The Edge

Winter Activity Guide

Thanks to another year of early openings, the ski and ride season is officially here. If you've been dreaming about floating in powder or trying out telemark skis, now's the time to get in line. The trend all over Colorado is steep and deep, with sky-scraping backcountry and extremes. Resorts are opening new bowls and formerly out-of-bounds areas to hikers, while making all that hike-to terrain they opened in recent years more accessible with snowcats, higher lifts and even helicopter drops. This insider's guide to the state's winter playgrounds will reveal all the new stashes while reviving some of the old history that's led many a ski bum to fall in love with Colorado's slopes and ski towns.

Arapahoe Basin

hey u gonna be sneaky again? remember me, i am the man who got the last lift ride of the day october 13 2006. u know me, I broke my first board on palavacini back in the 80s. ya know the days of sorrel boots. I hope to see ya soon.

— A post from matthew on the MySpace page of his friend Arapahoe Basin

Arapahoe Basin is a single, sixty-year-old male looking to network. His body type is "More to Love!" And this year, he's gotten a lot bigger — try 80 percent bigger. The Montezuma Bowl was the largest expansion of his life, adding 400 acres and 36 blue, black and double-black runs to his frame, accessed by the new, fixed-grip quad Zuma Lift. This fall, as friends like Matthew Womack waited for A-Basin to announce its opening day — which turned out to be a record-breaking October 10 — they grew more and more anxious to meet the new mountain.

"I'm fiendin.'"

"OPEN...OPEN...OPEN...OPEN..."

"This will be my 21 year of not missing an opening or closing day at the basin :)"

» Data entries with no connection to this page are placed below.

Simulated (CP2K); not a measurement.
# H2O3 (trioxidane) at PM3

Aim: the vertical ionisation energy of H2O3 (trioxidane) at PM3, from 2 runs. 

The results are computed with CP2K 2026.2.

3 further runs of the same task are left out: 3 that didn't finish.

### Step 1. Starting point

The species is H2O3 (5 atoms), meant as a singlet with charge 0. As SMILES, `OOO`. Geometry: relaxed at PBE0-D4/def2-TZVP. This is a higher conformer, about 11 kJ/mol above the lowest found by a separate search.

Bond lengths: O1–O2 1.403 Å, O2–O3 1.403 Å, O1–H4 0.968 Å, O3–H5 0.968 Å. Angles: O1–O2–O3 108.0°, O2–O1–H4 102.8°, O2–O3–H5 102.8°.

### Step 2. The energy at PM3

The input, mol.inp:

If A-Basin's 542 closest friends are anything like Womack, this enthusiasm isn't specific to the opening of Montezuma. They get this excited for the start of A-Basin's season every year because they simply love the place — the beach, the barbecue, the people, the history, the scenery. All of it.

Womack first discovered Arapahoe in 1988. The skateboarder started off skiing and then got a snowboard before there were snowboarding boots. He got to know the history of A-Basin while hanging out with older guys: "Like really old, like my grandfather's age, and they were still skiing, and they were good." Some of those older guys had been around since the resort's 1946 inception and knew the work and vision it took to make A-Basin a reality. "I dig the whole idea of these old-timers starting the ski industry," Womack says of people like Larry Jump, a 10th Mountain Division veteran who helped found the resort.

But what Womack loved most about A-Basin was the scene on the beach, that bank of snow that meets the parking lot at the base, and the wild camping parties and barbecues at night with dogs running wild and everybody having a good time. "People would take couches and put skis on the bottom, hike up in the middle of the night, and you'd hear this screaming up on the ski slope. People were going down the hill, and of course they couldn't steer," he remembers.

Campers have since been relegated to the upper lot, dogs aren't supposed to run wild, and the parties have mellowed slightly. But the skiing has not. A-Basin is still the highest skiable terrain in North America, and some of the steepest. The mountain also has one of the longest seasons, so that diehards keep coming until June. "Another thing that's a blast is at the end of the year, a little lake forms and people ski across it," Womack says. "It's fun watching people get wet and fall over. My friend Tim went across the lake and went swimming, and it was a cold day. We had to ride the lift to get back down the second half. He was soaking wet. Can you imagine? He wasn't happy, but it's something we look back and laugh about."

With Montezuma opening, Womack's feeling more nostalgic than usual. "It's not going to be the small ski resort maybe anymore," he says. While he's looking forward to the new terrain and excited to see his favorite resort getting bigger and better, he also hopes that things won't change too much.

General Information: www.arapahoebasin.com; 1-888-ARAPAHOE.

Location: 68 miles west of Denver via I-70, exit 205, then 12 miles east on U.S. Hwy. 6.

Hours: 9 a.m.-4 p.m. weekdays, 8:30 a.m.-4 p.m. weekends.

Snow Report: 1-888-ARAPAHOE.

Lift Rates: Early-season adult day pass: $45; early-season youth (15-19) day pass: $39; early-season child (6-14) day pass: $22; early-season senior (60-69) day pass: $42; early-season seniors over 70 day pass: $10; kids under 5 day pass: free. Peak and late-season day passes: TBA.

Terrain: 900 acres, with 105 trails; 10 percent beginner, 30 percent intermediate, 37 percent advanced, 23 percent expert. The base is 10,780', with a 2,257' vertical rise; summit: 13,050'.


Aspen Highlands

It's known as the locals' mountain. Marcus Scarth, an instructor at Aspen Highlands, says that's because it's by far the steepest. The Highland Bowl has a 48-degree pitch and some of the steepest, longest runs in North America, he points out.